New Pentagon boss Ashton Carter ‘unknown’ to Dutch media bureaus


The appointment of Ashton Carter as minister of defence of the US follows painful interruption in filling this role. Obama’s previous secretaries, Robert Gates and Leon Panetta, both compained that they were being sidelined by the White House. Readers of Jeremy Scahill’s books will know that Obama and his staff indeed wage war themselves, through the CIA and with secret operations of the Joint Special Operations Command. That goes over the head of the secretary of defence. 


Now, with new military adventures in the pipeline, Chuck Hagel has resigned, and it was widely expected that Michelle Flournoy, a former undersecretary of defence, would become the first female Pentagon boss. In 2007 Flournoy founded the Center for a New American Security, according to former presidential candidate and ex- senator Ron Paul a bulwark of the neoconservatives in the Democratic Party, financed by the military-industrial complex.

Flournoy however prefers to wait for a Hilary Clinton presidency in two years’ time—because then all brakes will be removed. Hilary after all is the war candidate, she wants to bomb Iran, she wants to bomb Russia, there is no limit. But the Dutch press, I know it already, will only be raving about the first female president, and then also the first female secretary of defence! It brings tears to your eyes.

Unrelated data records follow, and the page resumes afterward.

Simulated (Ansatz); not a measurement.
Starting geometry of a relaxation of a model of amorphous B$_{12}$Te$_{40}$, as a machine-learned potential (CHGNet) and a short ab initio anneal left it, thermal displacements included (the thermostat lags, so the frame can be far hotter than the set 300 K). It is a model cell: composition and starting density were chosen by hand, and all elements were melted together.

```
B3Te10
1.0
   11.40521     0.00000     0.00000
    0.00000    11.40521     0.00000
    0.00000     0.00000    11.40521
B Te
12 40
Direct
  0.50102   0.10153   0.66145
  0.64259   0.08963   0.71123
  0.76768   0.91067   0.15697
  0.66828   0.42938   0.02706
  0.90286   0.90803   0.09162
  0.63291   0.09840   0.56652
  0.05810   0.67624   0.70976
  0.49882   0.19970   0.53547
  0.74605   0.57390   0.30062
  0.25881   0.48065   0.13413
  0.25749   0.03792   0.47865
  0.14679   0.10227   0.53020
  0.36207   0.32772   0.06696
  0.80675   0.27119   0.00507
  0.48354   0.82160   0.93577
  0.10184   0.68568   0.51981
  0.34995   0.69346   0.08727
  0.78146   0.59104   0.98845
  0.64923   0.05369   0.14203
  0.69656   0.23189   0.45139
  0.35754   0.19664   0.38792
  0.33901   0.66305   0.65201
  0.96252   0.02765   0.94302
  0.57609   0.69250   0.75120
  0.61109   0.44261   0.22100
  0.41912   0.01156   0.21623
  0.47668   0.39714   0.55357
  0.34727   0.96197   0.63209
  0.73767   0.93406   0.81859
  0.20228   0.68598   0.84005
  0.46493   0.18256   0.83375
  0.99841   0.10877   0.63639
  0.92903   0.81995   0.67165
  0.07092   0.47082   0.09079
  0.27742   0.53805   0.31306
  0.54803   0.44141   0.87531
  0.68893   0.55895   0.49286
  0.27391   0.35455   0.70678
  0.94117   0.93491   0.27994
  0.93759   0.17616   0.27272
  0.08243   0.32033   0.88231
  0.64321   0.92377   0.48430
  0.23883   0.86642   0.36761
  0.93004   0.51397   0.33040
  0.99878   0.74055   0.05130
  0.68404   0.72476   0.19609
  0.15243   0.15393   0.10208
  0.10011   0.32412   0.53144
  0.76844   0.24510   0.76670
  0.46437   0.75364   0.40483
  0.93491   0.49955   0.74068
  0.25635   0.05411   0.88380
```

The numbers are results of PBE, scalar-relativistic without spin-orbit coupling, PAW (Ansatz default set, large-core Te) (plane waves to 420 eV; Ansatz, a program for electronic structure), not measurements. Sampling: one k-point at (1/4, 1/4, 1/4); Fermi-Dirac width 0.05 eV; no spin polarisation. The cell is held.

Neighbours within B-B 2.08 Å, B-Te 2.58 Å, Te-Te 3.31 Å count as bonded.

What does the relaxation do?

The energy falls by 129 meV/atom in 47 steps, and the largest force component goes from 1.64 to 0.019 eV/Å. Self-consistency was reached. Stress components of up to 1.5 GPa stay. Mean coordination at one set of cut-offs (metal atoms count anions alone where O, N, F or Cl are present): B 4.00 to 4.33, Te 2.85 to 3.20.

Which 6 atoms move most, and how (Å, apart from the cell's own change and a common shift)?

A taste of the knowledge of our media and its ability to capture the essence of the matter can be gained from Wednesday’s issue of NRC-Handelsblad, the Dutch newspaper of record. ‘Unknown Ashton Carter’, the paper heads its item. It then cites Obama that Carter is ‘not at all politically motivated’, which of course is good news under any circumstance. Luckily he was already undersecretary/ assistant secretary under Bill Clinton and again from 2011 to ’13, mostly to buy expensive weapon systems. He graduated on a Ph D in theoretical physics. Het Parool, the Amsterdam newspaper, goes deeper into the matter, of course we first hear that the physics graduate is ‘unknown’ and for his MA wrote a thesis on Flemish monks in the middle ages. He also worked as as 11-year old in a car wash in Philadelphia, on a fishing board, and helped out with an emergency service for people with intent to kill themselves. Again tears in my eyes.

That sums up what I read in the Dutch papers on the matter. An now: who is Ashton Carter?

Aston Carter is an insider the Pentagon universe who belongs to the select group of people who saw the 9/11 attacks coming. That is why he was able, years in advance, to give a detailed to-do list just in case. Jointly with CIA director John Deutch and Philip Zelikow, a confidant of Condoleezza Rice, Carter in 1998 wrote an article in Foreign Affairs, the journal in which US global strategy is being debated—a piece titled ‘Catastrophic Terrorism’. In it the authors argue that is there is a big attack on the US, like the bomb attack in the World Trade Center in 1993, but then a really big one, America’s security situation will radically altered. The US would respond with ‘scaling back civil liberties, allowing wider surveillance of citizens, detention of suspects, and use of deadly force’.

Not a bad prediction of the response to 9/11, you would think. Not that we had the chance to learn more about these premonitions afterwards, because Zelikow edited the official 9/11 Report, in which all suspicion that there had been advanced knowledge about the attacks in and around the Bush government, is summarily dismissed.

In August 2000 the three aforementioned authors (Deutch, Carter, Zelikow) again set themselves to writing a programme for the incoming president (Bush Jr. as it would turn out). In the collection of papers edited by Zelikow Ashton Carter wrote a piece in which he summed up the threats that the US would face from 2001. First, the rise of China, then the possible collapse of Russia and the proliferation of its nuclear arsenal, and third, ‘catastrophic terrorism of unprecedented scope and intensity… on U.S. territory.’

Within a year this did indeed happen, but our Dutch newpapers write about Carter’s expertise in physics and his work in the car wash, where he got into trouble because he apparently spoke up too often. That tells you enough about our media. My problem is that I don’t feel comfortable to have somebody heading the Pentagon with Ashton Carter’s background at a time when one spark may cause a major world conflict.